Everest’s poster, distributed through social media, featured Mentzen himself drinking beer from a cup. Another poster featured Marciniak wearing a Fifa referee kit. A post by Mentzen announcing Marciniak’s presence at the event was shared on Marciniak’s Facebook fanpage.
Marciniak was presented as a speaker on the event’s website alongside Mentzen, who subsequently praised Marciniak as a “genius speaker”.
He is considered one of the most highly rated international referees of his generation. He refereed the 2022 FIFA World Cup final between Argentina and France in December in Qatar and the 2018 Uefa Super Cup between Real Madrid and Atlético Madrid.
He was named “the world’s best referee” by the International Federation of Football History & Statistics in 2013.
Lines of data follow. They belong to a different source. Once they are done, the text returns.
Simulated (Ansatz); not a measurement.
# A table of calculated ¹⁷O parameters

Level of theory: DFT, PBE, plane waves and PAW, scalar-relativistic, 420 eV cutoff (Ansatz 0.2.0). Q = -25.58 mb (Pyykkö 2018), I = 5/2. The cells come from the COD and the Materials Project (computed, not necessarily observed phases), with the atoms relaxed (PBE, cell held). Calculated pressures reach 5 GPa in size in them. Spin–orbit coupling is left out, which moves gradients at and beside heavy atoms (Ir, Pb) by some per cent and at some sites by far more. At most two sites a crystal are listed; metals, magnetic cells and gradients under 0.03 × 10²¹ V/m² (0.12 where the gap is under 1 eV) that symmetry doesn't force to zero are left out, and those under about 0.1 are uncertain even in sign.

The Uefa inquiry into Marciniak’s involvement is expected to be undertaken by its chief of football, Zvonimir Boban, a former Croatian international, and its chief refereeing officer, Roberto Rosetti.
The organisation, mindful of a slew of recent claims of racism in football, is planning to make another announcement on Friday.
The Everest meeting in Katowice was advertised as a networking event for influential people to share their experience, with the most famous personality accepting the politician’s invitation being Marciniak, reports claimed.
Mentzen, who also buys and markets beer, told one journalist that the event would be a different type of conference. “The atmosphere will be closer to a rock concert, a boxing gala than a lecture hall,” he was quoted saying.
Mentzen, who spoke at the event, achieved notoriety in 2019 when he addressed a rally of the Confederation, a far-right group formed from extremist and nationalist parties and social movements.
He told supporters: “We don’t want the Jews, the homosexuals, abortion, taxes and the European Union.”
Mentzen’s brewery produced the beer White IPA Matters two years ago, accompanied by an advertisement showing a black barman drinking it in a bar decorated with Confederate flags, which sparked hundreds of complaints.
Other beers produced by the firm include Polish Freedom and Keeper of Texas. In February, he became co-chair of the council of leaders of the Confederation party.
Pankowski said Never Again was not calling for Marciniak’s removal from officiating the Champions League final, but hoped he would distance himself from the far right.
Uefa has faced repeated criticism for failing to tackle racism. The former France and Arsenal forward Thierry Henry expressed his frustration in April at gestures by football’s authorities including Uefa such as No To Racism patches on shirt sleeves and joint team photographs before games.
“I’ve had enough of looking at No To Racism on shirts. I’ve had enough of that lousy picture at the beginning of the game when we all come and focus on what’s on the field,” he said.
Uefa was condemned last year after fining Sevilla £4,319 for fans’ racist abuse of the Manchester City player Rico Lewis.